Gone are the times, when global war lingered – and the world held its breath while leaders haggled and struggled. This is 2018: Two aged presidents with a truly outstanding life experience record openly speak out for peace and understanding – and get chastised by a propaganda blast as if they had threatened mankind. There‘s definitely something deeply wrong in the state of the western world, not only in their corporate media. And that state reaches even as far as Australia and New Zealand.
Intrigue and secret service fingering appeared almost shockingly unveiled in the run-up to the much-awaited summit in Helsinki – and obviously directed to disturb it. London used some “Novichok” poison leftovers from the Skripal adventure – and sadly this time one person lost her life. British ex-ambassador Craig Murray, the most interesting and successful blogger in the United Kingdom, kindly busied himself yet again to point out the string of weak points in this sad and timely plot. And, funny, this story at least didn’t make it into the Helsinki after-summit press conference of both presidents. Total silence after the Skripal turmoil – will there be any personal consequences now in the British secret service or PR apparatus? Was this sad product from the once-famed British secret system the reason, why Trump attacked Theresa May that hard during his visit? Or do we go so far as to thank British authorities to ridicule anti-Russian and/or anti-Putin propaganda by utterly overblown fishy plots?
But the interference issue of the 2016 US presidential election was big game: Journalist questions picked up this single issue for more than half of total conference time – and a US TV correspondent interviewing the Russian head of state was obviously not allowed to do so without trying to personally hand over the dossier on 12 Russian secret agents under US accusation, while the interview was going on. There was a time in western media, when the Associated Press code of rules for journalists still had at least some meaning – and no journalist deserving the name would even think of assuming legal job functions for any country or any administration.
The New York Times fired away full power, opinion headlines ran: “Trump shows the world he’s Putin’s lackey” – “Trump and Putin vs. America”- “Why won’t Trump speak for America? The President lays himself at Vladimir Putin’s feet.” – the latter headline and introductory sentence being that of the editorial. Pictures show a moment, when Trump was not smiling – but Putin did – to underline the intended victory/submission spin.
Utterings of that kind would usually go as hate mail – but in the case of the two most powerful global leaders they make it to dominate page 1 of the strongest and world famous US daily.
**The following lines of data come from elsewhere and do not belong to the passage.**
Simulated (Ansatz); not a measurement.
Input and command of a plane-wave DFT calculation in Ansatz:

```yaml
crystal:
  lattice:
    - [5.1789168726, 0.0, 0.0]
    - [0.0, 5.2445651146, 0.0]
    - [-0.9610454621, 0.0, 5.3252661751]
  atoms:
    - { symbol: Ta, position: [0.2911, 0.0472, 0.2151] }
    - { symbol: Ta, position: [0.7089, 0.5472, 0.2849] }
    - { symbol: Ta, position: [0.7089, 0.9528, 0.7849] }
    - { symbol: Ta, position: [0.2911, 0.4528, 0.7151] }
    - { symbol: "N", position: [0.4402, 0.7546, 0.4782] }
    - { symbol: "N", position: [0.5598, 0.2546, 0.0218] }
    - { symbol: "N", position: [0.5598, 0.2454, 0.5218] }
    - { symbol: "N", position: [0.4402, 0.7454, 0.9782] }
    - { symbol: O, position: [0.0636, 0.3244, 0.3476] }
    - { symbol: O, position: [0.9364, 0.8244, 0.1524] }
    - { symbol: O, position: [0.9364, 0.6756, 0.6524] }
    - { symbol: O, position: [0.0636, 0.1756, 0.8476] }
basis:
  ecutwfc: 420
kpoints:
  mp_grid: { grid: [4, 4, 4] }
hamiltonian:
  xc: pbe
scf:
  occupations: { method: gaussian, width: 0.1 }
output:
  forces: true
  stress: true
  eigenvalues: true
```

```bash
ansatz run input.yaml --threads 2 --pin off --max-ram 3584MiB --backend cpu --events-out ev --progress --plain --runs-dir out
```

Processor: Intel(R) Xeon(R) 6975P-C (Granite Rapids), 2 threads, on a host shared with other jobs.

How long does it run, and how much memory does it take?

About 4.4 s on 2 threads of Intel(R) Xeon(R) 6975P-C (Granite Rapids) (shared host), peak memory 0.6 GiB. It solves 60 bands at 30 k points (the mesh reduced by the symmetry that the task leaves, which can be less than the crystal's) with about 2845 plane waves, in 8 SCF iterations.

German foreign affairs minister Heiko Maas reaches head lines here, remarking before the Helsinki meeting, that the US do not appear wholly reliable any more. Judging the US-Russian summit, the question arises, whether Trump needed to push the Europeans to ramp up their defense spending in order to bolster the US negotiation position before facing his Russian counterpart. Or was he in fact trying to hush up his critics, who opined, Trump should just skip the whole summit idea altogether? – by demonstrating to the whole world witnessing the unfolding of much expected and then unaccustomed and uncomfortable quarrels, that these allies do not want harsher words and political positions in confronting Russia, since they are unwilling “to put their money where their mouth is” – as goes the typical American one-liner?
Why would the “friends and allies” cry out that loud, when pushed to raise defense spending, thus denying this strong position to their unbeloved leader – and then complain here and there about his weakness facing his negotiating partner? ‘Speak softly and carry a big stick’ – that, too, seems to be forgotten. NATO appears divided, unsure of itself, its role and strategy, the economy isn’t doing too well, Trump’s trade belligerence adding to uncertainties. And as for “the big stick”, the old US doctrine threatening with war against any foe even thinking of reaching equal strength with the US – well, we missed the burial ceremony date.
Thus it’s not Trump establishing himself in Helsinki as a security risk for America, it’s the establishment’s own misbalanced propaganda, a huge global public relations misfiring. Why would they do that? What drives them?
No author likes to appear as some kind of preacher – for a political analyst that’s certainly no-go area. But this author gives a damn.
The Western financial system is a cliffhanger. For thirty or more years; the last call sounded in 1971, when the gold basis was gone from one day to the next. That is fact. The Dollar should never have been established as the global lead currency – a fairly governed neutral currency was the correct solution. The Euro’s collapse is overdue – as is the Dollar’s. Markets are ruling the system? Ridiculous propaganda, markets are rigged, as are the self-styled “rating agencies” in corporate ownership. China and Russia are preparing their goldbased currency, a feat which cost Libyan leader and African hero Gadhafi his life – and his people their country, their hopes and 80.000 or more lives. In order to avoid being held responsible, the tightly woven global network of financial and business cartels are planning the expected crash, thus assuring their earnings from it, that’s business, stupid. War is part of that strategy, always was. And in the dangerous times of internet, when people’s judgment and certainties drown in an overflow of unreliable and half-baked publications plus highly sponsored propaganda, chaos is the appropriate tool, splitting up opposition into a thousand unfitting pieces.
This system may force Trump to drop bombs on Iran one day – this is what the financial system gurus leaked a few hours after the summit had ended, including a date: It may happen this year. Is this just the usual blackmail, as Washington prepares to put in place the strongest sanctions ever against this peaceful country? Iran cannot fail to notice, that the 2+1 EU partners to JCPoA are unreliable – and is therefore forced to get its peaceful nuclear program going, in order to pay its bills.
Don’t look too much at detail and contradictions, look at the basic lines. Peace is good; stable and friendly neighborhood relations are a must. Russia is our dear neighbor, we won’t go into a third big war within one hundred years. And Iran must be protected like or better than Syria, no ifs and buts. End of story.